China-Taiwan: How the domino effect chenges the balance in East Asia
Written by Dimitra Staikou

Sun Tzu’s saying “The highest art of war is to defeat the enemy without fighting” in his manual “The Art of War” perfectly captures China’s stance on Taiwan, as China is currently exerting pressure, isolation, and control over Taiwan without direct military conflict. Specifically, China is conducting cyberattacks, disinformation, and psychological warfare campaigns aimed at destabilizing Taiwan and undermining citizens’ trust in their government.
Taiwan, under the leadership of President Lai Ching-te, is responding by modernizing its armed forces, increasing defense spending, and conducting extensive military exercises to strengthen its defense capabilities. At the same time, it has begun to develop new technologies such as unmanned vessels and invest in cyber defense. On the political level, Beijing’s strong rhetoric against Lai, following his statements in favor of a peaceful resolution and his reference to Donald Trump, shows China’s distrust of any attempt at international mediation.

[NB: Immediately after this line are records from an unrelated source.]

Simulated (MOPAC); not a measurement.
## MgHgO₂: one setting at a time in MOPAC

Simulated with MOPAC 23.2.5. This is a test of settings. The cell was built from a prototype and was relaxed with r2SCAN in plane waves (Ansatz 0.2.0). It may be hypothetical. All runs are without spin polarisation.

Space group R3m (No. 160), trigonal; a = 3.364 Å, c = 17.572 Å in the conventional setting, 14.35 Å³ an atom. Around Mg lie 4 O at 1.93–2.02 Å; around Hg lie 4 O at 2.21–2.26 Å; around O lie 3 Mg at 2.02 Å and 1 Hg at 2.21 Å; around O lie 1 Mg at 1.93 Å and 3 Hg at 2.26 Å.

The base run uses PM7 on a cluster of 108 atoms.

At the international level, the European Union and the United States have expressed concern about China’s stance, stressing that the UN resolution recognizing China does not cover the case of Taiwan. At the same time, military and diplomatic moves in the region, such as the new alliances currently forming in the Indo-Pacific, reflect an effort to limit Chinese influence. China, for its part, continues to exert pressure without opting for direct military conflict at this stage, implementing a “gray zone” strategy that combines threats, exercises, and public opinion to weaken Taiwan from within.
As China intensifies its military activities around Taiwan, QUAD member countries are being forced to redefine their roles and priorities. The United States is pushing for more active military involvement from its allies, with joint exercises, information sharing, and force deployment at strategic points in the Indo-Pacific. Japan has already strengthened its defenses in its southern islands, near Taiwan, while Australia, through the AUKUS alliance, is acquiring nuclear-powered submarines, making the QUAD’s naval presence more effective against China.
However, pressure from China is causing cracks within QUAD. India, which has complex relations with Beijing and seeks strategic autonomy, is cautious about any direct involvement in Taiwan. Thus, the QUAD is gradually transforming from a flexible cooperation mechanism into a field of internal imbalance as the US and Japan seek to deter China through military readiness, while India and Australia try to keep open channels of communication with Beijing. The result is a more “militarized but also fragile” QUAD, where the Taiwan crisis acts as a catalyst for its cohesion — or possible disintegration.
China’s increasing pressure on Taiwan affects the United States on multiple levels, as Washington considers Taiwan a critical pillar of its Indo-Pacific strategy. If Beijing succeeds in controlling the island, it will gain the ability to project military power deeper into the Pacific, directly threatening allies such as Japan and the Philippines. This is forcing the US to strengthen its presence in the region with a fleet, bases, and joint exercises, but at the same time increasing the risk of direct confrontation with China.
At the same time, Taiwan is a global center for microchip production, and China’s potential control of it would deal a serious blow to US technological and industrial superiority.
On a political and economic level, the crisis is intensifying competition between Washington and Beijing and causing internal pressures on the American political scene. Republicans are calling for a tougher stance in favor of Taiwan, while Democrats are trying to strike a balance between deterrence and avoiding military escalation. At the same time, the US is seeking “technological independence” from China by investing in domestic chip production and strengthening alliances with Japan and Australia.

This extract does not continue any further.